Friday, March 28, 2008

New Bangalore airport to add HK, US destinations

New Bangalore airport to add HK, US destinations

International airlines keen to begin commercial operations

Domestic airlines have requested for an average of 20-25 per cent increase in slots for summer.

Madhumathi D.S.

Bangalore, March 27

Come May, the greenfield airport at Devanahalli will be adding some new direct international destinations and airlines to Bangalore and bringing the Asia-Pacific and the US West coast closer.

At least five new international carriers are waiting to fly in or out of the all-new Bangalore airport when it starts commercial operations on May 11. Among them, the Cathay Pacific-owned Dragonair will be making its India debut and linking up Hong Kong. Whereas Kingfisher Airlines has been hoping for a historic direct San Francisco touchdown, probably in August, to link the two software hubs halfway across the globe.

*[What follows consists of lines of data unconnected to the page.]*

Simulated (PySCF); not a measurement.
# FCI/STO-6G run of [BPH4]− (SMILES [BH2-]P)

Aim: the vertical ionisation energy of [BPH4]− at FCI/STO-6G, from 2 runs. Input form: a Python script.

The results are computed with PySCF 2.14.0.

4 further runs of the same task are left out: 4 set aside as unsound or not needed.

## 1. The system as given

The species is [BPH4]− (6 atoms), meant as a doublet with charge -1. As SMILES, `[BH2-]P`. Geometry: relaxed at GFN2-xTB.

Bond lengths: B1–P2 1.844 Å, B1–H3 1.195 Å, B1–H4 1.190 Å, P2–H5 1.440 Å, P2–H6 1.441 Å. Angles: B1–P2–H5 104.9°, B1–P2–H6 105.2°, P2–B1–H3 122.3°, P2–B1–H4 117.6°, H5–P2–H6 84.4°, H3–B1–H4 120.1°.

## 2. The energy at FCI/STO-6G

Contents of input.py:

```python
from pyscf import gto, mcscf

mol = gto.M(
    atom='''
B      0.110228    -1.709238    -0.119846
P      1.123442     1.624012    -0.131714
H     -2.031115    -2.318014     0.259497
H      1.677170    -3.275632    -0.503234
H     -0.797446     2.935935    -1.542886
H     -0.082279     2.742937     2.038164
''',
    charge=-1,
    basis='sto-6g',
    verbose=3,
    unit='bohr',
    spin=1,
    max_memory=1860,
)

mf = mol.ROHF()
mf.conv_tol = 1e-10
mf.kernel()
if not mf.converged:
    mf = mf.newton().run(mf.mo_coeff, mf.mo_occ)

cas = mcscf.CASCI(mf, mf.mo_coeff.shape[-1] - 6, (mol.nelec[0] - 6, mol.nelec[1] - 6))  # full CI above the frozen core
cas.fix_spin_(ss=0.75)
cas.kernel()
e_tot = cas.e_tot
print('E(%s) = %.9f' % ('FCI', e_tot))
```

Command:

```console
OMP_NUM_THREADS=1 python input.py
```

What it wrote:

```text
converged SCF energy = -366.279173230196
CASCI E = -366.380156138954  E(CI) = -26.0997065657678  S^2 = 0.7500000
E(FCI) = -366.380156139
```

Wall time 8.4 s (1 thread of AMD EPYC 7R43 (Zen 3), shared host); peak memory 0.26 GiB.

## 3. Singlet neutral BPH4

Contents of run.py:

“We are confident that South India’s connections to the Far East, Europe and North America will improve substantially in the near future. Bangalore, with its strong business market, ideal location and the potential of a regional hub will now attract more domestic and international airlines,” airport operator BIAL said in reply to queries from Business Line. Dragonair has begun announcing its daily A330-300 arrivals starting May 25.

Two cargo carriers, Quickjet and the Singapore-based Jett8, too, have sounded out their intentions on Bengaluru International Airport.
Additional capacity

The other new airlines landing in the city are Air Mauritius; the low-cost Tiger Airways (part-owned by Singapore Airlines) and Oman Air with six flights a week. “The additional capacity at the new airport will enable these airlines to operate flights from the city,” BIAL said.

These will be operating in addition to the other European and Asian airlines that are already flying to Bangalore — Lufthansa, British Airways, Air France, Gulf Air, Air Arabia, Sri Lankan Airlines and cargo carriers such as Etihad, Transmile and Qatar Airways.

In addition, those that are already touching down at the HAL airport, such as Emirates, Thai Airways, Singapore Airlines and Malaysian Airways, have all sought increased weekly frequencies from Devanahalli.

The Singapore-based Tiger also has five other destinations in the country and is linked to South-East Asia, China and Australia.

With this, the airline frequency at the new location will increase to 1,595 flights a week or a traffic growth of 30 per cent over HAL airport. Fifteen per cent of the total flights are international, BIAL said.

Domestic airlines have requested for an average of 20-25 per cent increase in slots for this summer. Nearly 29 per cent of domestic flights have been given better flight timings in the new schedule.